This month the Government announced the launch of the Transition Plan Taskforce, the latest in a series of announcements on green finance in the UK. Here Seahorse reviews the UK’s new rules to green the finance sector through disclosure and how effective they are likely to be.

The problem with sustainable finance:

The core problem with sustainable finance is that there is not enough of it, and what there is sometimes isn’t as sustainable as it first seems. While ESG-related assets are estimated to account for one in three dollars managed globally, the exact meaning of “ESG-related” can be unclear. Last year we discovered that the world’s largest ESG rating company does not actually measure the impact of companies on the environment. Financial institutions and other businesses are also increasingly the target of criticisms that they are not doing enough to tackle their impact and address environmental risks, including accusations of greenwashing where their sustainability claims are not transparent and don’t seem to stack up.

The Climate Change Committee has recommended that to get the UK to net zero, additional infrastructure investment from public and private sources will need to scale up from £10bn per year in 2020 to £50bn annually by 2030 through to 2050. Over the past year the Government has made a series of new announcements aimed at greening the finance sector, but will they get us to where we need to be?

What are the UK’s new rules on disclosure?

The UK has a claim to be leading in green finance, having announced a series of measures including becoming  the first G20 country to put mandatory climate disclosures into law. 1,300 businesses will publish their first disclosures in 2023 for the financial year starting 6th April 2022, covering the UK’s largest traded companies, banks, insurers, and private companies with over 500 employees or £500m in turnover.

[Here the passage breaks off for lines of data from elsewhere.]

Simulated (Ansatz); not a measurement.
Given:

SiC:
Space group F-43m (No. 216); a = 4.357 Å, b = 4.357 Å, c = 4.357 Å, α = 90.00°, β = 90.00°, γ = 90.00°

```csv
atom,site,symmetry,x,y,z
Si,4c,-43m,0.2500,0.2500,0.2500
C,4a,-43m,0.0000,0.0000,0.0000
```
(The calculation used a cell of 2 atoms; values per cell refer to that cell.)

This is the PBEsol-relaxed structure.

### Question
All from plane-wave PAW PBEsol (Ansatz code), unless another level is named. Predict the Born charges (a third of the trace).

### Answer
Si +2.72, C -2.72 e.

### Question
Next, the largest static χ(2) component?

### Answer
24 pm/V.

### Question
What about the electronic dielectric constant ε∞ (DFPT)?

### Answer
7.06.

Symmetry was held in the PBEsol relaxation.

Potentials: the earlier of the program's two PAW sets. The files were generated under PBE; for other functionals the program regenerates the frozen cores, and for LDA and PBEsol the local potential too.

While a small number of companies are already doing this (including Tesco, Aviva, and Unilever), for the vast majority this is new territory. The new UK requirement is based on guidance from the Taskforce for Climate-Related Financial Disclosures, but in practice many of the rules, metrics, and best practices are being worked out and will adapt over the coming years.

In the simplest terms, companies will have to disclose the answer to these questions on the risks and opportunities of climate change:

1.       How much greenhouse gas does your business produce? And your wider supply chain? How are you measuring this?

2.       How will the physical reality of climate change impact your value chain? (E.g. Will your real estate be flooded every year by 2030?)

3.       How will the transition to deal with climate change impact your value chain? (E.g. Will your coal mines become defunct?)

4.       What business opportunities will there be throughout this? (E.g. Will you be able to sell lots of electric vehicles?)

5.       How much will this cost you? (E.g. What happens if a carbon tax is implemented?)

Using this information, they will then have to set targets on tackling climate change. Companies are often criticised for setting targets that are too general or are too far away. The TCFD guidelines call for targets that:

1.       Are easily measurable and linked to established metrics that align with climate science;

2.       Indicate the baseline scenario and set intermediate deadlines to reflect the urgency of decarbonisation and the timescales businesses usually operate on;

3.       Account for the various levels of responsibility a company has over its value chain.

In many ways the strongest change is the move towards making it mandatory for firms to publish transition plans on how they will act on the financial information above to achieve their targets, mitigate climate risk, and adapt to a low carbon economy in line with the UK’s net zero target. The Government has said it plans to legislate for this, becoming a requirement for large firms by 2023.

Even more so than with disclosures, what good looks like for a transition plan is not commonly agreed. This will be the role of the Transition Plan Taskforce announced earlier this month, headed by Minister John Glen and Aviva CEO Amanda Blanc, with the Secretariat provided by the UK Centre for Greening Finance and Investment and E3G. The TPT will spend the next two years working on the “gold standard” with industry, academia, and regulators like the Financial Conduct Authority. What is clear is that the transition plans will need to be based on specific actions with quantifiable impacts aligned with climate science, as well as being part of and informing broader company strategy rather than simply standing alone.

Will they work?

These measures will provide a huge boost to accountability in the UK’s finance system, and have the potential to shift capital allocation to sustainable ventures. The question remains whether investors will respond to this pressure or prioritise easy, established, short-term gains over the longer-term risk profiles and climate ambition of the companies they support. We have seen in the past few months that even with rocketing demand for renewable energy many major wind energy companies have struggled to turn that momentum into profit, while fossil fuel companies have seen record returns.

We may also see a growing divergence in institutions that are open to public pressure and those that are not. If major financial institutions are pushed to sell dirty assets, the question remains who is buying them. Last year saw a spate of hedge funds buying up oil and gas assets because of this. This year we have heard warnings that passive funds, such as exchange traded funds, may hang onto fossil fuel assets. What we do not want to see is high-carbon assets being offloaded onto less scrupulous or accountable investors. 

Limiting fossil fuels’ access to capital can bring big benefits both to UK decarbonisation and to our economy. Climate disclosures and transition plans will underpin these efforts. But the slow progress of sustainable finance shows that this needs to be matched with demand-led measures across the board to decarbonise our economy.